Second, the OFCCP was very careful in the CIR litigation to respond to the CIR as to ONLY those covered federal Government contractors “subject to OFCCP’s jurisdiction.” This is one step away from a related argument at OFCCP’s disposal as to why it need not disclose Component 2 data: that while OFCCP has jurisdiction over many companies which filed Component 2 data, OFCCP lacks jurisdiction over those companies to compel Component 2 Survey reports (since OFCCP did NOT join the EEOC in its “Information Notice” announcing the requirement of “employers” subject to Title VII jurisdiction and employing 100 or more employees to file the Component 2 “hours worked” and “pay data” reports).
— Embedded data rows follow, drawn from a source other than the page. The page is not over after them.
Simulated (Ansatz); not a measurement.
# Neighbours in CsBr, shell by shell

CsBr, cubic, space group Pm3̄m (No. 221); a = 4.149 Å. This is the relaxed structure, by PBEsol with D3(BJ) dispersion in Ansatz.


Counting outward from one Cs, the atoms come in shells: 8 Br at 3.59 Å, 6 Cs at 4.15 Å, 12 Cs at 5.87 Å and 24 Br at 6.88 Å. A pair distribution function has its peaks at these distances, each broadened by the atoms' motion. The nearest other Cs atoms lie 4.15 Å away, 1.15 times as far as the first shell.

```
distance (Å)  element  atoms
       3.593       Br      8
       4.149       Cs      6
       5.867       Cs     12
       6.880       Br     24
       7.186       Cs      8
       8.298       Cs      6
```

Third, if OFCCP were to obtain the Component 2 data pursuant to its 2011 Memorandum of Understanding (MOU) with the EEOC permitting it to share documents between agencies (perhaps in a Democrat Administration following the Trump Administration in a year or 5 years), OFCCP would step into the shoes of the EEOC’s restrictions on disclosure of data the EEOC has obtained pursuant to its legal authority. See the first sentence of para 5 of the MOU which would transmute Section 709(e)’s disclosure prohibitions to OFCCP’s exercise of its authority under Executive Order 11246: “When EEOC provides information to OFCCP, the confidentiality requirements of sections 706(b) and 709(e) of Title VII, apply to that information.”
NOTE: So, why didn’t this argument offer itself in the CIR litigation? Answer: Because the OFCCP obtains EEO-1 Component 1 Survey reports independently of the EEOC pursuant to OFCCP’s Rule at 41 CFR Section 60-1.7…but note that 60-1.7 lacks any Component 2 requirement and thus OFCCP has no way, independently of the EEOC, to compel any company to file Component 2 data. This is not controversial. The OFCCP and EEOC agree. Also see the second sentence of para 5 of the MOU: “When OFCCP receives the same information from a source independent of EEOC, the preceding sentence [i.e. sentence 1 of para 5] does not preclude disclosure of the information received from the independent source.”
Finally, giving company lawyers in future Component 2 litigation a chance to factually distinguish her decision as applicable to only EEO-1 Component 1 Survey reports, Judge Westmore, writing in the CIR case decision, specifically noted that the EEO-1 data at issue before her did NOT include salary information:
“Here, the EEO-1 reports require federal contractors to furnish the composition of the workforce broken down by gender, race/ethnicity, and general job category. (citation omitted) There is no salary information, sales figures, departmental staffing levels, or other identifying information in these reports. Rather, the diversity reports required merely disclose the workforce composition to ensure compliance with Executive Order 11246, which prohibits employment discrimination by federal contractors.”